Year-on-year transaction volumes fell during Q3 this year, says new report

The number of European insurance M&A deals for the first three quarters of 2022 hit an all-time high despite warnings that inflationary pressure will put a brake on continued momentum.

Research from FTI Consulting found there were 292 deals in the first nine months of this year, compared to 280 across Q1 and Q3 2021.

The number of M&A deals hit 190 during the same period in 2020.

The increase in deal volume comes as investors pursue opportunities to deploy unspent capital despite geopolitical tensions, economic turmoil and the rising cost of debt financing, said a statement from FTI.

The record deal volumes have been tempered by the fact insurance M&A transactions across Europe declined slightly in Q3 of 2022 – falling by two to 76, compared to 78 during the same period in 2021.

“Despite challenging market conditions and macroeconomic uncertainties, insurance intermediaries continue to face competitive auction processes and valuation multiples remain elevated, demonstrating the resilience of this sector,” said André Frazão, associate partner in the global insurance services practice at FTI Consulting.

Strong appetite

The company’s European Insurance M&A Barometer: Q3 2022 Update – released today (22 November 2022) – showed financial sponsors maintained a strong appetite for distribution and service deals.

There were 39 acquisitions by private equity (PE) backed portfolio companies and 12 directly by private equity funds during the reporting period.
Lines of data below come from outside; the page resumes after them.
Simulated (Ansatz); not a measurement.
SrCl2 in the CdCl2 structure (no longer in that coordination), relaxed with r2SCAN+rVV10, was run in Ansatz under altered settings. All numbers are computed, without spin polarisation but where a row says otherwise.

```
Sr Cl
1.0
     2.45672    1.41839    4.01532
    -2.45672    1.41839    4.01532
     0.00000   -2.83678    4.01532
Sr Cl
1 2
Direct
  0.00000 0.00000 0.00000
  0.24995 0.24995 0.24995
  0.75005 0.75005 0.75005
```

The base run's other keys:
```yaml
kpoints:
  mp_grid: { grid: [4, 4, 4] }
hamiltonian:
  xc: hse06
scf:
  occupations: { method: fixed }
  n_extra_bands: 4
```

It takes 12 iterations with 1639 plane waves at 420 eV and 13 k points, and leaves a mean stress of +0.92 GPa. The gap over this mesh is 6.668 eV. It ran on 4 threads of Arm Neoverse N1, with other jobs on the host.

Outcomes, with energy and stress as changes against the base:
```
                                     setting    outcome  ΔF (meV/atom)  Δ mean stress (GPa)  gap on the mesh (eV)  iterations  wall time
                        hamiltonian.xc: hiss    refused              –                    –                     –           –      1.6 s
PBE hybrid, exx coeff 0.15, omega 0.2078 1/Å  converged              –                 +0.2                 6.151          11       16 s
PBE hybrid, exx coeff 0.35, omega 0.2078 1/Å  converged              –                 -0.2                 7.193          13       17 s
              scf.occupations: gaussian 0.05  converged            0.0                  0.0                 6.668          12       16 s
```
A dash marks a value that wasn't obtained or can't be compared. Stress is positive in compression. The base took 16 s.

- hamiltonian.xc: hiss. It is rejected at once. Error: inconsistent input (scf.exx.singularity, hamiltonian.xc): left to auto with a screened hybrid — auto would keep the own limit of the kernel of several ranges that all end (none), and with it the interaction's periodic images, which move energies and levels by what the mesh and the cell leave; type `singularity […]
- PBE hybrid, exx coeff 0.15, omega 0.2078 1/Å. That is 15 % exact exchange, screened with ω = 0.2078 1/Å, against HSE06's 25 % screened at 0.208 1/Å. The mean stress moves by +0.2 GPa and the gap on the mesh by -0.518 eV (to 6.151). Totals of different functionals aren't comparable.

US based PE firms and bidders backed 10 acquisitions in Q3, taking the year-to-date total for this group to 38, suggesting that a strong dollar may encourage further US takeovers.

The UK and Ireland continued to lead the European insurance M&A market, accounting for 40% of the total number of deals in Q3 2022, whereas the Germany, Austria and Switzerland, France and Iberia regions saw the greatest increase in deal activity during the reporting period.

However, Frazão added that rising inflation was set to reduce the appetite for deals in the months to come as investors take a more cautious approach.

“With the ongoing inflation threat, rising interest rates could present a headwind to the buyouts market, with debt financing becoming more expensive, suggesting that valuations and deal activity may decrease in the coming quarters,” he added.